Introduction
Overview
Teaching: 15 min
Exercises: 0 minQuestions
What is Tapis?
What is the Streams API?
What is Abaco?
Objectives
Learn background about the Tapis’ Streams API and its organization.
Streaming Data Collection for Sensor Networks
Tapis
Tapis is a National Science Foundation (NSF) funded web-based API framework for securely managing computational workloads across infrastructures and institutions. The newest iteration, Tapis V3, has several new capabilities, including a multi-site security kernel, streaming data APIs, and high-level support for containerized applications. Tapis provides several APIs for data management and processing. We will be working with the streams API for handling stream style data typical of a sensor network.
Streams API
Tapis V3 introduces a Streams API for representing physical sensor networks and streaming and handling reported data. The API provides data-driven event support for real-time data coming through the API.
The API is structured into a hierarchy of organizational objects describing the sensor network being represented.
Projects
This is the broadest organizational structure available in the Streams API. This provides information describing the top level project data collection falls under.
Property | Description | Required |
---|---|---|
project_name | Project name | true |
description | Project description | false |
owner | string: Project owner | true |
pi | string: Project principle investigator (project lead) | true |
funding_resource | string: Funding source of the project | false |
project_url | string: URL for project online resources | false |
active | boolean: Current status of the project | false |
metadata | Object: Additional metadata for the project | false |
Sites
Sites are registered to projects and represent the physical location of the data collection instrumentation.
Property | Description | Required |
---|---|---|
project_id | string: ID of the project this site is associated with | true |
site_name | string: Project Site name | true |
site_id | string: Site ID | false |
description | string: Site description | true |
latitude | number: Site latitude | true |
longitude | number: Site longitude | true |
elevation | number: Site elevation | true |
metadata | Object: Additional metadata for the site | false |
Instruments
Instruments represent the physical instruments/sensors available at a given site. This is the hardware performing the data collection being monitored.
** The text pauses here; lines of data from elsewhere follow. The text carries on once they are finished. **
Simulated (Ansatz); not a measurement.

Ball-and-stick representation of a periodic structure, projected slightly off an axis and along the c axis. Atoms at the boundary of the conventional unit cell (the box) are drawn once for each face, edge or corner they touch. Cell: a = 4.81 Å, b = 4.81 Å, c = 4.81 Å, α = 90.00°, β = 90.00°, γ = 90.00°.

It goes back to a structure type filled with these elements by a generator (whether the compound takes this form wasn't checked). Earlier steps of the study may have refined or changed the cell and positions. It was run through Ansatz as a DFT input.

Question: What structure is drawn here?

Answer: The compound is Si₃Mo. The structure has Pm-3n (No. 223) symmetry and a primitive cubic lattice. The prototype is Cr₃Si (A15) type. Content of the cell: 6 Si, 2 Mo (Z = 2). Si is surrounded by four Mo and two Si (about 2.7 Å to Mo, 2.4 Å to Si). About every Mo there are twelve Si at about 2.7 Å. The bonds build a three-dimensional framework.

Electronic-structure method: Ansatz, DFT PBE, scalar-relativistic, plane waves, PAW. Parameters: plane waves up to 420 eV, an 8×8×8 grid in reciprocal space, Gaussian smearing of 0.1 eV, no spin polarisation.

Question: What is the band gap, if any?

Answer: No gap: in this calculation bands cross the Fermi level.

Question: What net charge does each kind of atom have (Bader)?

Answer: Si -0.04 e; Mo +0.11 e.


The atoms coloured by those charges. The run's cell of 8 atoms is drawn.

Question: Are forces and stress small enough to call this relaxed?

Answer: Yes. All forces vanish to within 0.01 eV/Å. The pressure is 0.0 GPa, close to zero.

Property | Description | Required |
---|---|---|
project_id | string: ID of the project this instrument is associated with | true |
site_id | string: ID of the site this instrument is located at | true |
inst_name | string: Instrument name | false |
inst_id | string: Instrument ID | false |
inst_description | string: Instrument description | false |
topic_category_id | string: Instrument category | false |
tags | string[]: Array of instrument tags | false |
metadata | Object: Additional metadata for the isntrument | false |
Variables
Instruments will typically record properties of the environment they are placed in and report out these values. For example, a climatological sensor station may record levels of rainfall, air temperature, and relative humidity for its location. These would each be stored as a variable. The variable objects provide metadata for each of these measured properties.
Property | Description | Required |
---|---|---|
project_id | string: ID of the project this variable is associated with | true |
site_id | string: ID of the site this variable’s instrument is located at | true |
inst_id | string: ID of the instrument this variable is recorded by | true |
var_id | string: Variable ID | false |
var_name | string: Variable name | false |
units | string: Units variable is measured in | false |
measured_property_id | string: ID of the property measured by this variable type | false |
shortname | string: Short name for the variable | false |
metadata | Object: Additional metadata for the isntrument | false |
Measurements
The final structure in the Streams API is the actual measurments recorded by the instruments. Measurement objects contain all the recorded measurements indexed by variable and the datetime of their recording.
Measurement Creation
Property | Description | Required |
---|---|---|
inst_id | string: ID of the instrument this variable is recorded by | true |
var_id | Measurement[]: Measurment definitions | true |
Measurments Definition Object
{
datetime: string
[variable_id: string]: number
}
Measurements Return Object
{
instrument: Instrument
site: Site
measurments_in_file: number
[variable_id: string]: {
[datetime: string]: number
}
}
Abaco Containers
Tapis provides functions-as-a-service (FaaS) through Abaco, which is based on the actor model of concurrent computation and Docker. Users define computational primitives called actors with a Docker image, and Abaco assigns each actor a unique URL over which it can receive messages. Users send the actor a message by making an HTTP POST request to the URL. In response to an actor receiving a message, Abaco launches a container from the associated image, injecting the message into the container. Typically, the container execution is asynchronous from the message request, though Abaco does provide an endpoint for sending a message to an actor and blocking until the execution completes, providing synchronous execution semantics. Abaco maintains a queue of messages for each actor, and is capable of launching containers in parallel for a given actor when the actor is registered as stateless. The functions run with an authenticated context that allows them to make requests to other Tapis APIs to perform actions such as data transfers or job submissions.
Here is an actor we will use today for generating a plot of some of our mock-sensor data and uploading it to Jetstream Virtual Machine https://github.com/scleveland/workshop_actor
Streams Event Handling
The streams API includes the ability to register and kick off Abaco containers when a measurement hits a defined threshold, sending the measurement definition to the container. Messages sent to the container are stored in an environment variable called MSG. This will allow users to automatically receive notifications or start processing tasks for measurements in real time.
Key Points
Tapis is an API framework for managing computational workloads.
The Tapis streams API provides organizational structures for representing sensor networks and streaming real time data.
Abaco provides function-as-a-service functionality to Tapis by allowing containerized workflows to be kicked off via messages sent by a client.